How This Book Is Organized

We have organized the book so that you can get started and make something happen on your home or test PC quickly and easily. We’re hoping that your excitement from making calls on your own phone system will inspire you to look further into the system’s complexity.

In order to make our delivery of this material as straightforward as possible, we have refrained from discussing the technical details of the signaling methods and architectural models throughout the first six chapters. If you want the theory first and the practical second, turn to Chapter 7 and read through the rest of the book before returning to Chapter 2. We think that most readers will prefer getting their hands dirty first.

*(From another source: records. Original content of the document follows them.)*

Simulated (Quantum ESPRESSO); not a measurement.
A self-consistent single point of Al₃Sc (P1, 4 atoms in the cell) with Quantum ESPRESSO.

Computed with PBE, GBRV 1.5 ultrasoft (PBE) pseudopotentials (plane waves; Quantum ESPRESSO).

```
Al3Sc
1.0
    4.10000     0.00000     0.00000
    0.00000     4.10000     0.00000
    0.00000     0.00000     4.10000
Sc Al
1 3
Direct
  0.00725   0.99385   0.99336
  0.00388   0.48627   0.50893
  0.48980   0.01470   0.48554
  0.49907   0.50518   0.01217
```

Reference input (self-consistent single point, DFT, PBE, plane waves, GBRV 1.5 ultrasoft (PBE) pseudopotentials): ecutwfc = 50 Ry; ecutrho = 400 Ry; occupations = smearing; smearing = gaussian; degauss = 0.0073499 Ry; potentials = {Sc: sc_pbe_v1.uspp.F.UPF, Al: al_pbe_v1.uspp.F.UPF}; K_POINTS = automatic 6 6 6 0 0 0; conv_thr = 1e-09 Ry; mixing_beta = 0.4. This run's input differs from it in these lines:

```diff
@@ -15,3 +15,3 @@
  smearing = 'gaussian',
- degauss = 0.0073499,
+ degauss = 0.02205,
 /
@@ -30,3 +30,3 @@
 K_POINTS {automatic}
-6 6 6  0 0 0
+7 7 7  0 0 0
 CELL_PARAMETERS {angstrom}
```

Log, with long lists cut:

Chapter 1, VOCAL: Say, What?

Gives you a brief overview of what this book, the software, and Voice over IP are all about.

Chapter 2, Setting Up a Phone System at Home

Provides instructions about getting a phone system working at home on a single Linux host and then adding new phone devices to your system.

Chapter 3, Setting Up an Internal Trial System

Provides instructions about setting up an internal system that can support dozens of users working in a professional environment. This chapter also includes configuration instructions for gateways and how to deploy the system onto a distributed network of hosts.

Chapter 4, Provisioning Users

Provides information about adding users to the system and the different options available for features and other end-user parameters.

Chapter 5, Configuring System Parameters and Dial Plans

Provides information about setting up global system values such as dial plans and the multicast address used for heartbeats.

Chapter 6, Provisioning Servers

Provides information about setting up individual server types, configuring their IP addresses, and adding new servers to the system.

Chapter 7, Session Initiation Protocol and Related Protocols

A general overview of SIP, SDP, and the different message types used by these protocols. Includes some illustrated call flows and a line-by-line analysis of the basic message content.

Chapter 8, Vovida SIP Stack

A specific overview of Vovida’s implementation of a SIP stack including class diagrams, discussions about data structures, some insight into how the stack was developed, and what the engineers were working on as this book was being written.

Chapter 9, Base Code

A short but important chapter about the base code that is common to most of the VOCAL servers.

Chapter 10, VOCAL User Agent

Discusses the SIP user agent (UA) that comes with VOCAL. This UA is useful for testing and demonstrating how the software works, but it was never intended as a practical softphone for end users. This chapter discusses the data structures and some basic call flows.

Chapter 11, SIP Proxy: Marshal Server

The Marshal server is our name for a SIP-edge proxy server that provides authentication and security for VOCAL. This chapter looks at the data structures that make the Marshal server work and includes additional, general information about authentication, security, and working with firewalls.

Chapter 12, Redirect Server

The VOCAL Redirect server performs the duties described in the standard (RFC 2543) and also provides registration and location services. This chapter looks at the data structures and provides additional information about routing, ENUM, and Telephony Routing over IP (TRIP).

Chapter 13, CPL Feature Server

The Call Processing Language (CPL) Feature server is an implementation of the SIP proxy that provides basic features such as call forwarding. This chapter provides information about CPL and the data structures that make up the server.

Chapter 14, Unified Voice Mail Server

As a trade show demo, we wrote a voice mail server. Despite its basic functionality, it works for a small user population and has become a popular module within the user community. This chapter explains the data structures and a few of the solutions that we implemented to make this service work.

Chapter 15, MGCP Translator

The MGCP translator allows VOCAL to talk to MGCP gateways, which are normally attached to analog phone sets. This chapter discusses the MGCP protocol stack, the translator, and call flows through the state machine.

Chapter 16, H.323 Translator

The H.323 translator allows H.323 endpoints such as NetMeeting or H.323 gateways to be used with VOCAL. This chapter provides a simplified look at the data structures with some basic call flows.

Chapter 17, System Monitoring

We took the UC Davis SNMP stack and adopted it into VOCAL to provide network monitoring. This chapter discusses how this was accomplished and how you can add a new Management Information Base (MIB) to your system.

Chapter 18, Quality of Service and Billing

Advanced topics. Quality of Service (QoS) and using the Open Settlement Protocol (OSP) are still in a state of development. This chapter also discusses how we built a Remote Authentication Dial-In User Service (RADIUS) stack to talk to billing servers.

Chapter 19, Provisioning

Provides an analysis of the code behind the provisioning system that is shown in Chapters 4, 5, and 6. It then discusses the new provisioning system that we plan to merge with VOCAL.

Appendix A, VOCAL SIP UA Configuration File

An annotated configuration file that explains all the available settings for the VOCAL SIP UA.